Gruesome Playground Injuries
This sweet, delicate and frequently very funny little play touches your heartstrings without insistently yanking at them, and its decorum is much of its charm.
We first meet Kayleen (Mariah Gale) and Doug (Felix Scott) as children in a school nurse's office—she has a dodgy tummy that hints at emotional problems, while he is accident-prone, if by accident you mean riding his bicycle off the school roof in imitation of daredevil Evel Knievel.
In the next eighty minutes playwright Rajiv Joseph and director Justin Audibert will take us through the following decades, not in chronological order, with further scenes in school and then at roughly five year intervals afterwards.
Doug will retain his propensity for body-damaging lapses of judgement (playing with fireworks, standing outside in a lightning storm) while Kayleen's emotional and psychological fragility will become more and more evident.
Throughout, though leading separate lives, they will somehow be there for each other at crisis moments, though an addition to the quiet pathos of the piece is that they will somehow always be just out of sync, taking turns reaching out to each other just as the other is self-protectively closed up.
The story of two damaged people finding each other has been told before, and Joseph's play doesn't quite shake off the shadow of a whole genre of 'heart-warming' movies.

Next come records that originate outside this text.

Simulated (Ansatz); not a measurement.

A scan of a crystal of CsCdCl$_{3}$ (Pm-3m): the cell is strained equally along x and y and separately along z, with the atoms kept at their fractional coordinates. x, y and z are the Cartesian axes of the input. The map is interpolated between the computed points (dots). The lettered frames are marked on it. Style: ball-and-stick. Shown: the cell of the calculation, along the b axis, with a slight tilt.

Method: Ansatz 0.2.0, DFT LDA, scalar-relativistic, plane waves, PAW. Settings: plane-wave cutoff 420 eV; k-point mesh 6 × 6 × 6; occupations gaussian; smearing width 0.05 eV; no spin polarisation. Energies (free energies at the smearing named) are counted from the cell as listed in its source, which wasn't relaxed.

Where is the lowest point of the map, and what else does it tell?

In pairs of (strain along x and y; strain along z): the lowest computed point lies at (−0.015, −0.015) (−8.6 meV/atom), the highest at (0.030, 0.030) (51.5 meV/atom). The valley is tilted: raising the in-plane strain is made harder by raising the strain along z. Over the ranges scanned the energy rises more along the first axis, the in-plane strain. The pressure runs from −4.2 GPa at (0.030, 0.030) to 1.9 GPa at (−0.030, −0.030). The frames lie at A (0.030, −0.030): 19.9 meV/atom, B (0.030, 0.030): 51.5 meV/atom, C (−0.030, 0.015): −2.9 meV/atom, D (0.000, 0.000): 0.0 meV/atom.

What sets it apart, aside from the admirable fact that he doesn't force an arbitrary happy ending on the tale, is the delicacy with which he tells it, acknowledging the limitations and occasional ridiculousness of the two characters and never shoving the sentiment in your face.
Director Audibert and his actors capture this delicate touch perfectly, allowing us to come to the characters and the emotions. Mariah Gale wisely keeps Kayleen a little too closed-up and unknowable for her to become a stock tragic heroine, while Felix Scott lets us consider the possibility that Doug is just too dumb to be allowed out by himself (and no less attractive a chap for that).
Lily Arnold's design creates an angled transverse that adds a touch of Caligari-style skew to things, and the director and actors nicely incorporate the several costume changes and painting-on of scars and bruises into the magical reality of the play.